Natural gas, a so-called bridge fuel, has put together a mini-rally in February from the Arctic-like conditions that have blanketed many parts of the United States. However, industry observers aver that the energy commodity is a long-term play since many economies, particularly China’s, are transitioning to natural gas to power their countries. The $3-per-million British thermal units (btu) price might seem like a discount now compared to where it could be heading over the next five years.
Soybeans surged to a seven-year high of $14. Corn is flirting with an eight-year high of $6. Wheat recently reached a seven-year high of $6.93. Agricultural commodities are climbing on a broad array of factors: the weather in South America, countries instituting export restrictions to curb domestic prices, and inadequate production levels in the United States. But the most significant aspect is Chinese demand, skyrocketing over the last nine months, as the country attempts to refill its strategic reserves. The latest U.S. Department of Agriculture (USDA) World Agricultural Supply and Demand Estimates (WASDE) report anticipates that Beijing is not finished – and producers are having a tough time satisfying this ferocious demand.

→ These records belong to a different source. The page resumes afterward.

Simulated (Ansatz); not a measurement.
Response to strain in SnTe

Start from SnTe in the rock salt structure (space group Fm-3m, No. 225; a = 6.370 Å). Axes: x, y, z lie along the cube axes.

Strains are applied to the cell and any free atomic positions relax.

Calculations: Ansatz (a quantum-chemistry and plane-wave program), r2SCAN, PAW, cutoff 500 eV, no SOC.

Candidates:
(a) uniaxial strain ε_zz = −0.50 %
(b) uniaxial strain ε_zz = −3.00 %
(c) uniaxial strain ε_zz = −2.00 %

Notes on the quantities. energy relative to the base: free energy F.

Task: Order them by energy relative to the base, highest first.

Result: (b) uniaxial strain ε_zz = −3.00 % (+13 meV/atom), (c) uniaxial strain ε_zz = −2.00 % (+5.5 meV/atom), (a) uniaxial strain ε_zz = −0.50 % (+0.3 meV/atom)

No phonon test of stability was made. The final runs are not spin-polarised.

Headlines in the metals market are routinely dominated by gold. But while gold is forecast to retest $2,000 this year, it is the industrial metals that are soaring. Copper is testing a ten-year high of $4. Platinum is homing in on $1,400, while palladium is targeting $2,500. Silver is projected to rise to $33 sometime this year due to stronger investment and industrial demand. JPMorgan analysts noted that the boom in metals could also be a result of “unintended consequences” in the fight against climate change since they are necessary to construct renewable energy infrastructure, batteries, and electric vehicles.
Life Is Expensive
Following last month’s two-day Federal Open Market Committee (FOMC) meeting, Fed Chair Jerome Powell dismissed inflation concerns, revealing that “we’d welcome higher inflation.” But his lackadaisical view of inflation is contradictory to that of many of his colleagues, some of whom have encouraged the public to get used to higher price inflation. Financial markets are pricing in a higher cost of living, commodity prices are skyrocketing, and governments worldwide are spending and printing at levels unseen before. These conditions could make the 1970s look like a period of deflation.